Levers, HAVA, and "Compliance"

Kudos to Brad Friedman for making a good call on a subtle point in his comment on my posting about Bo Lipari's coverage of the NY State testing of voting systems. Brad objects to my statement that lever machines are not compliant with the Help Amercia Vote Act (HAVA). And rightly so! The bad news about the adjective "HAVA compliant" is that people can and do disagree about the interpretation of that Act of Congress. The good news is that the noun "HAVA compliance" is well defined by facts on the ground, if not in the Act itself.

Those facts on the ground are composed of each state's implementation of its HAVA compliance plan, under the oversight of the U.S. Department of Justice. The DoJ has for years been working with states, including the lever-machine states of NY and CT, on each state's HAVA compliance plan. Those plans in NY include the use of machine-counted paper ballots, some hand-marked, and some from ballot marking devices that provide enhanced access for voters who are unable or unwilling to mark paper ballots by hand. Those plans do not include the continued of lever machines.

So we can say that lever machines are not part of HAVA-compliance (noun) in NY or CT.

Further, I got the impression, from talking to folks involved in HAVA compliance program implementations, that there was no chance of a compliance program being approved if it was based on the continued use of lever machines. If true, that might well based on what Brad would consider a misinterpretation of HAVA.

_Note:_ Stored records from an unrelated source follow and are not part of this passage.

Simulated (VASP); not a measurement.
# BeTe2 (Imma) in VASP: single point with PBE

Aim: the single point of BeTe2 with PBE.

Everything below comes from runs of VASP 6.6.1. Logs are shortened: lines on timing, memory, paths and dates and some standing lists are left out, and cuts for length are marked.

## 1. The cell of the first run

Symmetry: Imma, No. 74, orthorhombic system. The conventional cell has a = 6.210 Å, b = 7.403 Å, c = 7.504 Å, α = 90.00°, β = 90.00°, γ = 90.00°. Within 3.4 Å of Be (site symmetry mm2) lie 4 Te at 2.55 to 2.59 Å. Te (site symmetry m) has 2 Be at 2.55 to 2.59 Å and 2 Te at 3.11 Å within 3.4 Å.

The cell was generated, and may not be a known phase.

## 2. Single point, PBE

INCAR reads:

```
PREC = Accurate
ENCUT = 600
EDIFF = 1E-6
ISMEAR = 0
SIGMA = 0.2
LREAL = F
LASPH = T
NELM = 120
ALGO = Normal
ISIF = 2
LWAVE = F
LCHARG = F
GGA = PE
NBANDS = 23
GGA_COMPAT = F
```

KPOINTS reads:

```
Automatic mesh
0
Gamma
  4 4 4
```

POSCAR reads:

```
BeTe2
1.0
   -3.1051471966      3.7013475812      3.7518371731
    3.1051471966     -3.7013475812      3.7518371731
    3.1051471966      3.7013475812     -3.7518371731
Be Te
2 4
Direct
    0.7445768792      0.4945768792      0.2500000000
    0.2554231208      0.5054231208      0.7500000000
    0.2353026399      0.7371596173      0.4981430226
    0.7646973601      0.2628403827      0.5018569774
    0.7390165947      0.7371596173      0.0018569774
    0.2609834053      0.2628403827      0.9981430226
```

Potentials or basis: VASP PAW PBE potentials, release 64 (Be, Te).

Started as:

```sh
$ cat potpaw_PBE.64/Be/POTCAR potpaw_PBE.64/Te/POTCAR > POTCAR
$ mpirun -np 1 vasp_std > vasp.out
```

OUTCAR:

Would it be possible for a state to have an acceptable HAVA compliance plan that included lever machines? Perhaps a plan that included electronic DREs for enhanced access, lever machines (which are mechanical direct-record election devices), and tools for combining the results from both into an auditable election result? Possibly, but likely we'll never know, as the last few HAVA-compliance program engines pull into the station at the end of ride.